Breaking that down a little, I pulled the stream using open-uri, then parsed it using JSON.parse, then linkified it using John Gruber's excellent (and extremely long) url matching regex and a regex of my own design for linkifying the twitter usernames that are mentioned in a tweet. The rest of the code is just formatting.

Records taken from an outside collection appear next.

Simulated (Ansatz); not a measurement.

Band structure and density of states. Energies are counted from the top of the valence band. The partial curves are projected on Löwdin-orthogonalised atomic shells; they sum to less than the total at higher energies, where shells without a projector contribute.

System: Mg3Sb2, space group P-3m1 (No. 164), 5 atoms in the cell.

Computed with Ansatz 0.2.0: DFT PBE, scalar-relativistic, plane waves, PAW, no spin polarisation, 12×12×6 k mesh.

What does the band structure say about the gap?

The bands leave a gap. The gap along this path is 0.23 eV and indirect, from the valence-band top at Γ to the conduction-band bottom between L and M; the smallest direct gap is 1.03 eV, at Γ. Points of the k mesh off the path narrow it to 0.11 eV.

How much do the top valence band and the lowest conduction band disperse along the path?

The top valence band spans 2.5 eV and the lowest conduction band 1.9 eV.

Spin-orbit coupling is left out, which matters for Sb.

Here's a bit simpler code for my 12 most recent Flickr images:

<%  if flickr_enabled == true then

  require 'open-uri'
  require 'json/ext'

  flickr_url = "http://api.flickr.com/services/rest/?&method=flickr.people.getPublicPhotos&format=json&nojsoncallback=1&api_key=#{ENV['flickr_key']}&user_id=#{ENV['flickr_id']}&per_page=12"
  response = open(flickr_url, 'User-agent' => 'amdavidson.com').read
  photos = JSON.parse(response)["photos"]["photo"]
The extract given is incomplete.